This is a two-pass assembler. That means that on the first pass it figures out where all the labels go, then on the second pass it generates code. I know there are popular multi-pass assemblers out there (like DASM for 6502), and they have their own design philosophy. I'm sticking with the philosopy that was used by the old EDTASM assemblers for the TRS-80. There are a few EDTASM-isms that you might notice, if you know what to look for.

But being a two-pass assembler, there are some things you can't do. You can't ORG to a label that hasn't been defined yet, because on the second pass it'll have a value, and your code will go into a different location, and all your labels will be at the wrong address. This is called a "phase error". You also can't use a label that hasn't been defined yet with DS or ALIGN because they affect the current location.

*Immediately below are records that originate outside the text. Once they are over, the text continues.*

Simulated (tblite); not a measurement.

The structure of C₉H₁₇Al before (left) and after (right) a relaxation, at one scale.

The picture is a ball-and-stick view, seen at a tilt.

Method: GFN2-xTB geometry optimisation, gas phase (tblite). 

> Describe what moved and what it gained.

Some CPUs like the 6502 and 6809 have different instructions which can provide smaller faster code based on the size of an operand. To make this work, the assembler keeps an extra flag in the symbol table during the second pass, which tells if the symbol was known yet at this point in the first pass. Then the assembler can know to use the longer form to avoid a phase error. The 6809 assembler syntax uses "<" (force 8-bits) and ">" (force 16-bits) to override this decision. The 6502 assembler can also override this with a ">" before an absolute or absolute-indexed address operand. (Note that this usage is different from "<" and ">" as a high/low byte of a word value.)

Some assemblers can only output code in binary. This might be nice if you're making a video game cartridge ROM, but it's really not very flexible. Intel and Motorola both came up with very nice text file formats which don't require any kind of padding when you do an ORG instruction, and don't require silly "segment" definitions just to keep DS instructions from generating object code. Then, following the Unix philosophy of making tools that can connect to other tools, you can pipe the object code to another utility which makes the ROM image.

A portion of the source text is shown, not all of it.